The headline for an article in the Times Literary Supplement reads: "The Self You Choose." The article concerns how the poet Thom Gunn tried to find a new identity in part by changing his given name from William Guinneach Gunn. Can we really choose a self? Though we can give ourselves a new name or even change our sex, we are always chained to our ethnic identity. I will always be of Jewish descent.

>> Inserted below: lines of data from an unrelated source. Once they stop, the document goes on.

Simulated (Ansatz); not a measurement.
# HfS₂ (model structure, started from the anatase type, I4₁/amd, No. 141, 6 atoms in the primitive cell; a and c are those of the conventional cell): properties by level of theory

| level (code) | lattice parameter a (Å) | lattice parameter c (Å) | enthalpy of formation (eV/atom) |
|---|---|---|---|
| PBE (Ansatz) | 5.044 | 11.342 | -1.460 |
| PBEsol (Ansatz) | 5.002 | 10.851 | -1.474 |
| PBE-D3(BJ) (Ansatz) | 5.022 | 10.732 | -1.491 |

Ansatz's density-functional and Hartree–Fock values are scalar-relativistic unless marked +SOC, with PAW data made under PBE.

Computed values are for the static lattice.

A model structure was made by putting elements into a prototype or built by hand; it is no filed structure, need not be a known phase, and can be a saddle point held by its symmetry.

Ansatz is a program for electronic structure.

I could ignore my ethnic heritage, dismissing it as inconsequential. Or I could brood about it, as Philip Roth often does in his novels. Or I could embrace it. The brother of a Jewish woman I know has three sons who have a strong sense of their Jewish identity, but each has chosen a different way of celebrating it. One is a secular Jew—interested in Jewish culture but not observant. Another is a Reform Jew—that is, observant but only mildly so. The third has become a Hasidic Jew—choosing a very strict and demanding version of Judaism, immersing himself in a world filled with Jewish rites and rituals.

It is unlikely that I will choose any of these Jewish identities; I'm in my sixties and haven't chosen one of them yet. Though I have not tried to hide my Jewish heritage, I've more or less ignored it for the last forty years. Yet the Jewish component of my identity cannot be gainsaid. "Memory," a writer in the Economist says, "is central to the question of 'who am I?'"

I have many memories of my Jewish childhood. The main thing about my Jewish childhood is that for the most part it was not very Jewish. My parents never went to services, and they never followed Jewish dietary laws. When I was growing up I often had bacon for breakfast and occasionally ate ham and cheese sandwiches for lunch. My mother, whose parents were Orthodox Jews, tried halfheartedly to observe some Jewish rites. On Hanukkah, a relatively minor Jewish holiday, she made latkes (potato pancakes) and put up a menorah to commemorate the eight-day holiday. On the first night of Hanukkah we said a prayer when we lit a candle, but when I became a teenager this practice stopped. [End Page 256]

My parents also halfheartedly celebrated Passover. Jews are supposed to substitute Passover dishes for their regular dishes. We did not do that, but we did not eat bread during the Passover holiday. And on the first night of Passover we went to a seder given by my mother's sister and her husband. They were Reform Jews who kept a kosher household. I found this religious celebration a chore. I was bored by the obligatory reading from the Haggadah—the Passover prayer book. Year after year we read the same stories, uttered the same prayers, asked the same questions, and heard the same answers. I tried to read the passage assigned to me as quickly as possible. The faster I read, the sooner we would eat.

I also had mixed feelings about my uncle. I liked to talk to him because he was an educated man—a leading public-health official who had a master's degree from mit. But I could see that he disliked my father, who was a traveling salesman with an eighth-grade education. Though my father could try anyone's patience with the same corny jokes every year, he was my father, so I did not like the expression I saw on my uncle's face when my father was talking.

In one respect, however, I was a very traditional Jewish kid: from the age of ten to thirteen I went to Hebrew school for two hours three times a week. I feared the military-looking Israeli woman who was our teacher. She would rap your knuckles with a long pointer if she thought you had not prepared for the class. It was not painful, but it was humiliating. My strongest memory of Hebrew school was the moment after class when I opened the door of the dark and dank Hebrew Institute of University Heights in the Bronx...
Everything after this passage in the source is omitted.